Navalny ally Leonid Volkov announces ‘break from public activities’ over signed letter asking to lift sanctions against several Russian oligarchs

Head of Russia’s Anti-Corruption Foundation Leonid Volkov has announced that he would be taking a break from his “public socio-political activities in the capacity of the chairman of the board of the ACF International Foundation”, as per his official Telegram channel.
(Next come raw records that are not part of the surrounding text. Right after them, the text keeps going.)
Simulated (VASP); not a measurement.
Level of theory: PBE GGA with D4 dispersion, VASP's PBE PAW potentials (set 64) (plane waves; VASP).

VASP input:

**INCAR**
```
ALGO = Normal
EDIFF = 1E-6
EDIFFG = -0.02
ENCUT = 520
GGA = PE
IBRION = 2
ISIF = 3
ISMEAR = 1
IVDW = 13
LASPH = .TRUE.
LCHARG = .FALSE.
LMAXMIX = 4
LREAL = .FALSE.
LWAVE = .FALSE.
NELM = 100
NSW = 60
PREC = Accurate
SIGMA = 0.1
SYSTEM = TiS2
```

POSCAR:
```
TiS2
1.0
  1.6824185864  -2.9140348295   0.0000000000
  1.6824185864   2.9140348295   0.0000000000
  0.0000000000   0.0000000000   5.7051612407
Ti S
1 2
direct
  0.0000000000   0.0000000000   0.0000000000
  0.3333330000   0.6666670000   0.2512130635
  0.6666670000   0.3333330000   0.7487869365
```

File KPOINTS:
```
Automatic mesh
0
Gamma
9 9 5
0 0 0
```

“In October 2022, I signed the following letter and sent it to the office of Josep Borrell. This letter was a big political mistake. Even worse, having signed it, I exceeded my authority — I didn’t sign it on behalf of myself, but on behalf of the organisation. I didn’t let my colleagues know [about my decision] and, consequently, I let them down,” Volkov writes.

Yesterday, 8 March, former editor-in-chief of Echo of Moscow Alexey Venediktov posted a letter asking to lift sanctions against Alfa Group leaders that was addressed to President of the European Commission Ursula von der Leyen and the EU Foreign Affairs High Representative Josep Borrell. However, this letter is dated February 2023.

The letter names Russian oligarchs Mikhail Fridman, Petr Aven, Alexey Kuzmichev, and German Khan. The authors of the letter ask to lift sanctions against the billionaires, their argument being that the businessmen are not connected to the government and also invest a lot of money into the Ukrainian economy.

Aside from Volkov, the document was signed by TV Rain founder Natalia Sindeeva and co-founder Vera Krichevskaya, former Vice Prime Minister of Russia Alfred Kokh, opposition politician Leonid Gozman, journalists Sergey Parkhomenko and Leonid Parfyonov, businessman Yevgeny Chichvarkin, and economist Vladislav Inozemtsev.

The letter published by Venediktov is dated February 2023. The letter posted by Volkov in his statement has a similar message as the one posted by Veneditkov. However, the only signature on the letter posted by Volkov is his.

According to Volkov, the letter was meant to create division among Russian elites, however, he was wrong. He apologised to his colleagues, supporters, and opposition politician Alexey Navalny, founder of the Anti-Corruption Foundation.

Initially, Volkov refused to confirm the authenticity of the document posted by Venediktov. “I didn’t sign the letter posted by Venediktov, my signature has been photoshopped. How and why Venediktov ended up with this letter in this form — I don’t know,” he previously tweeted. In his statement about taking a break, he repeated this sentiment, stating that he did not agree to his signature being used in the February letter.